A friend sent me the following request earlier this week:
I was wondering if you knew how to use SQL to parse a column and return multiple individual records where text in that column is started with
<B>This is a test</B>. The column might have these tags multiple times.
Sample Column Text…
This is a test <B>Test</B> How is it going <B>Get this Text Also</B>
It should return…
Test Get this Text also
Challenge accepted! Here is my initial reply:
You’re going to hate me, but you can do this with SQL’s XML functionality. I have built a test case that works on your sample set.
NOTE: ALL XML FUNCTION NAMES ARE CASE-SENSITIVE (lowercase), EVEN THOUGH SQL IN GENERAL IS NOT.
Consider the following table, which represents your existing table, which I presume has the HTML stored as a
CREATE TABLE dbo.ParseExample ( HTMLText VARCHAR(4000) NULL )
Now we insert your test case into it:
INSERT INTO ParseExample VALUES('This is a test <B>Test</B> How is it going <B>Get this Text Also</B>')

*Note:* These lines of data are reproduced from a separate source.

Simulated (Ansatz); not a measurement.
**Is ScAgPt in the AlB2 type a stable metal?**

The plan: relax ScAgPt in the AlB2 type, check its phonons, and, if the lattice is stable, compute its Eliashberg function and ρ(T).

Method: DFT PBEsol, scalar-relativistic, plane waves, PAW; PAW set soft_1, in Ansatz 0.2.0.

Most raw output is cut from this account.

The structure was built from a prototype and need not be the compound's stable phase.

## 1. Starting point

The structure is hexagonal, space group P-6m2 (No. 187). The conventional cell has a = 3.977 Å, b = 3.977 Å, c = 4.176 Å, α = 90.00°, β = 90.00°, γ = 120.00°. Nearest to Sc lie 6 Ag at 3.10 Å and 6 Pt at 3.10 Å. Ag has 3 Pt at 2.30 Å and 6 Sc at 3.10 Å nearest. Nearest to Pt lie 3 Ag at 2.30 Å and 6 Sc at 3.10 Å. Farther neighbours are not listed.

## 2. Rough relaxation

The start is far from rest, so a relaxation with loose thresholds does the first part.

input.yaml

SELECT * will bring back what you’d expect.
So, we can convert the HTML into XML (even though it’s not valid XML) on the fly using a common table expression:
WITH Converted AS (SELECT CAST(HTMLText AS XML) AS X FROM ParseExample) SELECT * FROM Converted
Now you can do fun things with XPath and XML functions. For example, to just get the
<B> elements and their values (the XPath
//B will look for bold elements wherever they are in the XML DOM), you can use the
WITH Converted AS (SELECT CAST(HTMLText AS XML) AS X FROM ParseExample) SELECT X.query('//B') FROM Converted
But this isn’t useful, because the result still has the
<B> tags and also returned everything in one column, which isn’t what you want. So then you use the
nodes function to get individual rows for each node that matches the XPath query, and then the
value function to extract just the text (and not the tags) from that:
WITH Converted AS (SELECT CAST(HTMLText AS XML) AS X FROM ParseExample) SELECT nref.value('.', 'nvarchar(max)') BoldText FROM Converted CROSS APPLY X.nodes('//B') AS R(nref)
The above returns exactly what you were looking for. I look forward to hearing you explain how it works to the client. :)
Of course, there was one more wrinkle – his actual live data had
entities in it, so the XML parser was choking on that with:
XML parsing: line 1, character 9, well formed check: undeclared entity
In follow-up discussions he decided to just do this in the common table expression:
(SELECT CAST(REPLACE(HTMLText, ' ', ' ') AS XML) AS X FROM ParseExample)
I personally would prefer something more like:
(SELECT CAST(REPLACE(HTMLText, ' ', '&nbsp;') AS XML) AS X FROM ParseExample)
Anyway, I thought I would document this just for fun.